The year after the US-Pakistan deal, Nehru was off to the Soviet Union, addressing its people on state television—the first non-communist leader to do so. Months later, Communist Party First Secretary Nikita Khrushchev and Premier Nikolai Bulganin came to India. They officially dropped the Soviet policy of neutrality on Kashmir, and said Kashmiris have already expressed their desire to be a part of India, and no plebiscite was therefore needed.

First Secretary of the Communist Party of the Soviet Union Nikita Khrushchev & Indian PM Jawaharlal Nehru at Indo-Soviet Friendship Rally in Moscow on 8 September, 1961 | X @INCinHistory
First Secretary of the Communist Party of the Soviet Union Nikita Khrushchev & Indian PM Jawaharlal Nehru at Indo-Soviet Friendship Rally in Moscow on 8 September, 1961 | X @INCinHistory

For all practical purposes, the die was cast. India and Pakistan’s rivalry now had clear poles on the international stage—if Pakistan had the US, India had its own superpower ally. The most immediate benefit for India was a veto in its favour at the United Nations Security Council (UNSC) on the question of Kashmir.

India’s foreign policy under Nehru was already showing signs of steering away from his carefully crafted non-alignment.

In some ways, the Indian elite’s scepticism of the US, which was refracted through the prism of the British, predated the country’s independence in 1947. Many educated Indians saw the US as a “den of materialism and crime”. Nehru himself, in as early as 1928, wrote that “it is the United States which offers us the best field for the study of economic imperialism”.
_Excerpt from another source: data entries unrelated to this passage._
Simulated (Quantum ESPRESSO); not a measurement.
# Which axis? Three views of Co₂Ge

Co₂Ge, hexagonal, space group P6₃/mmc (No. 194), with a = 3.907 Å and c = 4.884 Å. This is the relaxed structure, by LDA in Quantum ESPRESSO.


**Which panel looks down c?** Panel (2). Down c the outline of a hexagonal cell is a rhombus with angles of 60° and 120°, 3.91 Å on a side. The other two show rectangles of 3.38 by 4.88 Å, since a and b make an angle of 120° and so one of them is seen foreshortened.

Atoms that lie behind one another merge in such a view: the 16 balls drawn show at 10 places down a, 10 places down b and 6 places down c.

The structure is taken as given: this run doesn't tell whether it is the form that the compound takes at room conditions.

But in the Second World War, the US was arguably the most important country to repeatedly prod the UK to end its colonial empire in India, thereby changing Indian attitudes towards the US.

Post-Independence, Nehru, who himself was deeply aligned culturally with the US in terms of his beliefs in democracy and liberty, sincerely sought to develop a close relationship with it. However, the Americans’ continued dependence on the UK, which they thought understood India better, regarding issues relating to security in the Subcontinent, significantly thwarted development of India-US relations on their own terms, says former Indian diplomat Shyam Saran.

By the 1950s, US dependence on the UK for engaging with India, its strategic relationship with Pakistan, and its all-encompassing preoccupation to contain communism had consolidated some old Indian suspicions and created a few others.

In fact, by this time, the friendliness with the Soviet Union and scepticism towards the US were not just the preoccupation of the elite, says Khurshid. “By the 1950s, it was quite clear that the US was not on India’s side even though it could not do anything to prevent India from achieving its objectives.”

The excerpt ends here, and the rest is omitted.